Happy Thursday, y’all! I hope you’re all having a fantastic week. I wish lots of great books on all of you! And now I’m here to share a couple great books that I finished yesterday.
The bride ‧ The plus one ‧ The best man ‧ The wedding planner ‧ The bridesmaid ‧ The body
On an island off the coast of Ireland, guests gather to celebrate two people joining their lives together as one. The groom: handsome and charming, a rising television star. The bride: smart and ambitious, a magazine publisher. It’s a wedding for a magazine, or for a celebrity: the designer dress, the remote location, the luxe party favors, the boutique whiskey. The cell phone service may be spotty and the waves may be rough, but every detail has been expertly planned and will be expertly executed.
But perfection is for plans, and people are all too human. As the champagne is popped and the festivities begin, resentments and petty jealousies begin to mingle with the reminiscences and well wishes. The groomsmen begin the drinking game from their school days. The bridesmaid not-so-accidentally ruins her dress. The bride’s oldest (male) friend gives an uncomfortably caring toast.
And then someone turns up dead. Who didn’t wish the happy couple well? And perhaps more important, why?
This adult thriller was perfect for me since I’m all about the seasonal reads right now. Lucy Foley wove such a tangled web of ugliness on this creepy island. I enjoy thrillers where I can’t tell if a paranormal element is coming into play until the end, and this is one of those. And, you can’t tell who did “it”, or even what “it” is because there are just so many twisted people at this wedding. It was a fun read, and I gave it 4.5 stars.
Shiori, the only princess of Kiata, has a secret. Forbidden magic runs through her veins. Normally she conceals it well, but on the morning of her betrothal ceremony, Shiori loses control. At first, her mistake seems like a stroke of luck, forestalling the wedding she never wanted, but it also catches the attention of Raikama, her stepmother.
Raikama has dark magic of her own, and she banishes the young princess, turning her brothers into cranes, and warning Shiori that she must speak of it to no one: for with every word that escapes her lips, one of her brothers will die.
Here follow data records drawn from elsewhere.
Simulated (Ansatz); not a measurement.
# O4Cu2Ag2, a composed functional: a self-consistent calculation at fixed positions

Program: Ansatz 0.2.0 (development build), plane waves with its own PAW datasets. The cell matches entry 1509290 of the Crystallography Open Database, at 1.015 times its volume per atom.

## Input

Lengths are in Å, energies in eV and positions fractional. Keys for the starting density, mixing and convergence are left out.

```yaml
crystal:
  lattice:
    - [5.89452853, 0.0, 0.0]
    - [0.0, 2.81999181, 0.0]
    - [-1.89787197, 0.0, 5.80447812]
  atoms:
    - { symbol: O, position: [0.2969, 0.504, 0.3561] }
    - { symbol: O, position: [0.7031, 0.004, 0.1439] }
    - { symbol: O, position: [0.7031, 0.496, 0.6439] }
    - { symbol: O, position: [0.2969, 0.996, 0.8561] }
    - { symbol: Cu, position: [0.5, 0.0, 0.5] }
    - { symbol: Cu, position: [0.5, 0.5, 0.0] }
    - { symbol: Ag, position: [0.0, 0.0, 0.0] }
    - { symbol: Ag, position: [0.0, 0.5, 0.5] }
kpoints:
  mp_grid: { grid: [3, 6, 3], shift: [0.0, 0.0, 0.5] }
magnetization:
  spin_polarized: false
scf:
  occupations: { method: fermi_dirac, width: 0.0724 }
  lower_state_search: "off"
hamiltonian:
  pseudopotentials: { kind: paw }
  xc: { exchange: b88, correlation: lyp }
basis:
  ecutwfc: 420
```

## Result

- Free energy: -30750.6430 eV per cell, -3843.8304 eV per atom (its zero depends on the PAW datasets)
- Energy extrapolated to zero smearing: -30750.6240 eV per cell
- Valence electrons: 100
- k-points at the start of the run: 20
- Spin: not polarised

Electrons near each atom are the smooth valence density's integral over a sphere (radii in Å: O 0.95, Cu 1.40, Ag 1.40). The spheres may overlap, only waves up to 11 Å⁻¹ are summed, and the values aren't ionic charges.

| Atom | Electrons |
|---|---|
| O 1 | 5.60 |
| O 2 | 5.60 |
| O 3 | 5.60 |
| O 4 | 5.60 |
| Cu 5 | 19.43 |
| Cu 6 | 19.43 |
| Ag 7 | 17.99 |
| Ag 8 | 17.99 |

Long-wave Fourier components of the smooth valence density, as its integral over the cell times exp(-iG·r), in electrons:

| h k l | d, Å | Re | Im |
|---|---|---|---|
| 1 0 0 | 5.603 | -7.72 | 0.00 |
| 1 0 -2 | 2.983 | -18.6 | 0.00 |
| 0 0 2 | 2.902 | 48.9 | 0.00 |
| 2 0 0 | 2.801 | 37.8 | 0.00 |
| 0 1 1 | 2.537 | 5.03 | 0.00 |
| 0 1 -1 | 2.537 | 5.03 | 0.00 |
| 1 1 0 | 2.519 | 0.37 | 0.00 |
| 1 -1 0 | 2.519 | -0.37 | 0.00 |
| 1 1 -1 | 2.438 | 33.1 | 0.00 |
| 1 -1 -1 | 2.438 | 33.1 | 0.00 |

Penniless, voiceless, and alone, Shiori searches for her brothers, and, on her journey, uncovers a conspiracy to overtake the throne—a conspiracy more twisted and deceitful, more cunning and complex, than even Raikama’s betrayal. Only Shiori can set the kingdom to rights, but to do so she must place her trust in the very boy she fought so hard not to marry. And she must embrace the magic she’s been taught all her life to contain—no matter what it costs her.
I absolutely loved this book, and I can’t even decide where to start. We have an emperor’s only daughter, Shiori, who is being given into an arranged marriage to Takkan. And to make things interesting, this daughter has magic, which is forbidden. On the day Shiori is to meet her betrothed, she finds herself drowning in a lake while trying to save her paper crane (brought to life) and best friend, Kiki, and is saved by a shapeshifting dragon, Seryu!
Then, Raikama, her stepmother, uses dark magic to place a bowl on Shiori’s head that can’t be removed and has her moved far away. Raikama turns Shiori’s six brothers into cranes. And if Shiori utters a word, one of her brothers will die.
There’s a sweet, slow burn romance that I won’t comment on because I can’t without giving too much away. There are villains coming from multiple angles (sorcerers, demons, and people), and you often can’t tell whether someone is friend or foe. And you have a beautiful sibling bond between Shiori and her brothers. And, of course, Shiori’s bond with Kiki.
Yesterday I was asked if this was appropriate for young teens. The answer is yes, unless the idea of snakes and demons freaks your child out. While there are scary villains, it’s all presented in a fashion that you’d see in a Disney fairytale. There’s romance, but let me say that Shiori wouldn’t even hug her beau long with thoughts of her brothers stepping in. LOL! And that hug doesn’t even come until the very end.
I also want to mention how the story ends. You get a complete story, there’s no cliffhanger to what’s happening in this story. However, you get the stage set for another book, so that makes it feel like you have a big cliffhanger. It definitely left me wanting the rest of the story! 5 Stars!
I obviously had a lot more I could say about Six Crimson Cranes than I could with The Guest List. LOL! While completely different stories, I enjoyed them both.